Boost for rice production: Asian African Consortium, UCC sign MoU
The Asian African Consortium (AAC), a subsidiary of the Jospong Group of Companies, has signed a memorandum of understanding (MoU) with the University of Cape Coast (UCC) to undertake research to boost rice, maize and soya production in the country.
The objectives of the partnership are to identify common areas of collaboration to address the overall mandate of the parties, develop a plan for collaborative operations and detail the scope and principles of engagement between the parties, while aiming to achieve food efficiency in the country.
The Chief Executive Officer (CEO) of the AAC, Adelaide Araba Siaw Agyepong, noted at the signing ceremony in Accra last Thursday that the agreement would facilitate ACC’s collaboration with the UCC research institutes across Ghana, deepen research and development for social change, as well as deal with challenges for economic growth and development.
She added that it would also facilitate the establishment of a research and development consortium comprising business, crop science, technology, agriculture engineering and chemical engineering as a standing committee to advise on the full value chain in rice, maize, soya and the production of other staples.
“Again, this arrangement will facilitate the establishment of a seedling centre for the commercial production of seedlings for sale to farmers,” she stated.
She emphasised that “the ACC’s integrated rice project is to make Ghana self-sufficient in rice production, resulting in significant economic benefit for the country”.
The AAC CEO noted that the partnership was crucial to increasing collaboration and boosting the economy.
Mrs Siaw Agyepong expressed the hope that the MoU would pave the way for other collaborations between the two institutions.
The Vice-Chancellor of the UCC, Prof. Johnson Nyarko Boampong, reiterated that the university had a specialised training for students to become entrepreneurs and self-sufficient, and to also create jobs for others.
“We also focus on empowering our students with competencies to succeed in life,” he added.
He noted that with Ghana’s abundant resources and arable land, it still imported food, which it could produce locally.
“It is very sad that Ghanaians have to import from other countries to feed ourselves, yet there are countries with no arable lands who have found ways to produce food locally and even export,” he said.
He stressed that the university was fully behind the project, noting that the UCC, in its small way of complementing efforts to curb importation, had acquired a 450-acre plot for agricultural purposes.
The Executive Chairman of Jospong Group, Dr Joseph Siaw Agyepong, noted that agriculture and research must go hand in hand to ensure that the country derived its full benefits.
He noted that rice was now a staple food in Ghana, and initiatives must be taken to produce quality and the needed quantity, adding that this could not be achieved without the academia.

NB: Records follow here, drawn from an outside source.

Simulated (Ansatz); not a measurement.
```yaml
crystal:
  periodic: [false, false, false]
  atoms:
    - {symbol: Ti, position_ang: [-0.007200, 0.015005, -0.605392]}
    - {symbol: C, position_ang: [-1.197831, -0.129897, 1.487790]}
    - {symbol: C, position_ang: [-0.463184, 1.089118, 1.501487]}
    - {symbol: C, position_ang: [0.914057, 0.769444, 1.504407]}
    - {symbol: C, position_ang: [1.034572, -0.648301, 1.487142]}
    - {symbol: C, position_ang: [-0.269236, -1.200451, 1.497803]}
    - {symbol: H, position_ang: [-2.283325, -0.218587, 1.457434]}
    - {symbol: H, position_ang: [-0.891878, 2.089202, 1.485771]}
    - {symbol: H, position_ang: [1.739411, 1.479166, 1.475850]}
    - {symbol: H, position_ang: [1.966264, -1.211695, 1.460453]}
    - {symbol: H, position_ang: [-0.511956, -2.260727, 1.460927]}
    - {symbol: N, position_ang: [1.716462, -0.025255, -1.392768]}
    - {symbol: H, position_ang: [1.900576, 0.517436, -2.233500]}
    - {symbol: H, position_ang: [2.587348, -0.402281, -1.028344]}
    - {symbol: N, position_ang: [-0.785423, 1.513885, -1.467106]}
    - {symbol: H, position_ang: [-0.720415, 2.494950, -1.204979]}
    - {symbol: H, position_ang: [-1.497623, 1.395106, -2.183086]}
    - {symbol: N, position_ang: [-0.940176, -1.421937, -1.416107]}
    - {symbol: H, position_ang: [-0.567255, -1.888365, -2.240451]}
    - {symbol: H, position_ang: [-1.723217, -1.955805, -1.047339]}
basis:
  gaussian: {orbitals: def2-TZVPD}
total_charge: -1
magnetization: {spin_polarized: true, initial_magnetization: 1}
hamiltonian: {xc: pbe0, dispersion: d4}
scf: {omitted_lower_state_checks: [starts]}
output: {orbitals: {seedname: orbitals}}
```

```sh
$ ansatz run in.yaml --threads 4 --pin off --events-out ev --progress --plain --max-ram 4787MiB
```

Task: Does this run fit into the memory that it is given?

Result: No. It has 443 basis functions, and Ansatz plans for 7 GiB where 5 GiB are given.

He urged the university to ensure that it produced seedlings that could withstand local conditions, as well as producing good yields.
“We have the knowledge and resources to see this through.
Therefore, you have no excuse not to perform,” he said.
Last year, AAC entered into partnership with major rice industry players in Thailand and Ghana to develop an integrated rice farming project.
This move stemmed from the government’s decision to boost the economy through an import substitution effort.
A core team later visited Thailand for the Ghana-Thailand Business Conference in March 2023 with researchers from various universities in Ghana, as well as major players in the rice industry.
Last year, Ghana spent over GH¢6.8 billion (equivalent to $560 million at current market rates) importing rice, a grain that can be produced locally.
While total rice consumption stood at 1.4 million metric tonnes in 2022, imports worth $560 million accounted for 800,000 metric tonnes of the consumption figure, with domestic production catering for the remaining demand, according to data from IDH Sustainable Trade, a foundation headquartered in the Netherlands.
Similarly, according to the Ministry of Food and Agriculture, between 2010 and 2020 the country’s rice imports hit a staggering $8 billion.